Written by Steve Gielda, Principal – Ignite Selling

Many people in selling know at this point it is important to get inside your customer’s head – to think as your customer thinks. We cannot think about our offering, talk about our offering, present our offering and be successful selling our offering to clients across the board. We need to be thinking about our client’s industry, trends, needs, problems and opportunities from their point of view.

It is also important to think like your competitor. Your strength is their weakness, your opportunity their threat, and vice versa. The strategic approach you take with these strengths, weaknesses, opportunities, and threats ought to be weighed carefully against what your competition is also trying to do. If you want to emphasize your strength, they want to hide a weakness. If you want to offset a threat, they are trying to capitalize on an opportunity.

Strengths
We recommend using a competitive analysis tool to first prioritize the selection criteria which are considered important by your customer. The next step is to evaluate the areas in which you are considered to have an advantage over the competing alternatives. You are looking for the relationship between the importance to the client and your strength compared to your competition.

The greatest challenge when it comes to our strengths is holding our ground. One of the most common traps sellers fall into is complacency. With regard to strengths, it’s acting as though a customer’s opinion will not shift or change over time. Remember, the competition is looking to displace us, to erode our strengths, or offset them with strengths of their own.
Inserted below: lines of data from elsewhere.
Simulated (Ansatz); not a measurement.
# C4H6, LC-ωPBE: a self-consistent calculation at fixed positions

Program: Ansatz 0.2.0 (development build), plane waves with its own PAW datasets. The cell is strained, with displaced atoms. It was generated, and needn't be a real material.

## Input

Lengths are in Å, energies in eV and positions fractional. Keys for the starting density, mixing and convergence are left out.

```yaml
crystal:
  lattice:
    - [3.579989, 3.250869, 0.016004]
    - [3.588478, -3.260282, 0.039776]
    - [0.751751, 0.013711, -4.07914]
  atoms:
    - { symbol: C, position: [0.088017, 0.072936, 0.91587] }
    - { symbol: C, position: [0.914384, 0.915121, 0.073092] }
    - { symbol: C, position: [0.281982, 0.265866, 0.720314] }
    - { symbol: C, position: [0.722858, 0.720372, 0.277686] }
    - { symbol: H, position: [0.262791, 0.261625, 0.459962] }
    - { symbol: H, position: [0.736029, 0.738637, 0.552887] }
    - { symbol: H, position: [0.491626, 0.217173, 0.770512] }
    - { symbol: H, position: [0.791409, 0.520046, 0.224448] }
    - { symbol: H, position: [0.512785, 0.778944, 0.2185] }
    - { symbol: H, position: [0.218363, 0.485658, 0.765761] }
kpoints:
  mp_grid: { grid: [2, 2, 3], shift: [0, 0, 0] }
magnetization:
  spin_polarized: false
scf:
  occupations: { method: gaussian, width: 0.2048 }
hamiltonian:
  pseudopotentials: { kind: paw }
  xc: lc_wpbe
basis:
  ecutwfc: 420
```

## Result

Emphasizing our strengths by continuously “reselling” them to the customer is one approach. Most salespeople default to this approach because they are comfortable touting what they are good at. Who is not? The downside risk in this approach is human nature. We tend to discount the self-praise of others; it is well crafted and scripted. Not only do we discount it, we might even be offended. Over-selling your strengths may have counter-productive effects.

What would your competitors do?
What would your competitors attempt to do with regard to your competitive strengths? Some might attempt to discredit you. To what result? Well, how do you feel about politicians who attempt to discredit their opponents or product manufacturers who talk badly about their competitors?

Another approach is to persuade the customer to want the strength less – that is, to make the selection criterion less important, especially when compared to areas where their company is strong. Sometimes this is called overtaking, which amounts to substituting one criterion for another on their ranking scale.

When faced with a situation of a customer criteria that is not in your favor, you can use questioning techniques to explore the situation. “Why is that so important to you?” And, “What could some of the consequences be if…?” These types of questions reinforce in the customer’s mind the idea of the importance of criteria where you are strong. Getting the customer to articulate the rationale is important for several reasons. The first, and perhaps most important reason, has to do with an old selling proverb: “If you say it, they can doubt it; but if they say it, it’s true.” The second reason questioning works has to do with ownership. When the customer expresses the rationale – when they specify why they want what they want – it is in their own words. Therefore they own it. They are then more possessive of it and are better able to communicate the rationale to others (to explain or defend it, if needed).

Weaknesses
Those criteria which the customer sees as important, but where you are at a comparative disadvantage to your competition, are considered weaknesses. The challenge in dealing with a weakness is that it’s difficult to make a customer care less about something that they feel strongly about. Have you ever tried to tell someone on the opposite side of the political aisle to let go of their favorite issues? To care about them less? How did that go?

It is often possible to influence, or redefine, criterion to be in your favor. For example. often times price is a selection consideration. It is often possible to get someone to consider the “total cost of ownership” in place of simple price. However, this questioning and influence must be done cautiously. I recommend you test the willingness of your customer to look at things in a different light, otherwise you risk alienating them.

Another approach to dealing with a weakness is to alter how importantly the criterion is regarded by the customer. However, let us restate a grand caveat. If a customer has determined that something is important, it will almost always be difficult to make them think otherwise. Unfortunately, that is our challenge here: persuade them to care less than they say they do.

A third approach is to persuade them that you are stronger than they realize. Or, you could simply strengthen your offering. Unfortunately, we all have weaknesses, and our customers generally know what they are. If the customer believes you’re weak in one area, and they are correct, then you have one option: change the criterion’s importance. If the customer is wrong about you, and you’re actually better at something than they believe, then it is about changing that perception and providing evidence to support the position.

Our goal here is to see ourselves very openly and candidly in comparison to our competitors strengths. Having open conversations internally on this topic can help in doing an accurate competitive analysis. The more open and accurate the conversations and the analysis, the better.